With the appointment of Jadek Pensa, female judges will have the majority in the nine-strong Constitutional Court for the first time in Slovenia's history.

The new judge was the second nominee of President Danilo Tuerk, after MPs rejected his initial candidate Rado Bohinc, the chancellor of University of Primorsko, on 30 March.

In choosing the supreme judge nominee, Tuerk decided to forego the six applicants who applied to the second call for candidates for the position, nominating Jadek Pensa instead.
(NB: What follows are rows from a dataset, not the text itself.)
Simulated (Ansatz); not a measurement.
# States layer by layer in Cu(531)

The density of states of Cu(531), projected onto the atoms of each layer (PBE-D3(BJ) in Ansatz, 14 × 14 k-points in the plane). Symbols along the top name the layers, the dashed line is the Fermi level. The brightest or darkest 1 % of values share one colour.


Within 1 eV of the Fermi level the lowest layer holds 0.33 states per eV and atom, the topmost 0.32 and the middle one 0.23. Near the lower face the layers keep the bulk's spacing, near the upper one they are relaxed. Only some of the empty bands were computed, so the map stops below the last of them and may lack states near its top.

She was endorsed by the the parliamentary Credentials and Privileges Commission by 10 votes to 4 last week and had been promised support from all deputy groups bar the opposition Democrats (SDS) and People's Party (SLS).

While the coalition parties praised her professional qualities, SDS deputy group leader Joze Tanko said ahead of the vote that his party could not shake the feeling that this was another case of "favouring the lawyers' lobby", which is now getting direct influence over decisions of the Constitutional Court.

Jadek Pensa had previously been nominated for the post by former President Janez Drnovsek in 2007, but was rejected in a time of tensions between Drnovsek and the then Prime Minister Janez Jansa of the SDS.

Jadek Pensa, who was born in 1959, was elected a district court judge in 1995. In 1997, she was appointed to the position of senior judge at Ljubljana Higher Court.

Since 2008, she has worked as judge at the Supreme Court's commercial department.

In Slovenia, judges are allowed to hold a single nine-year term in the Constitutional Court.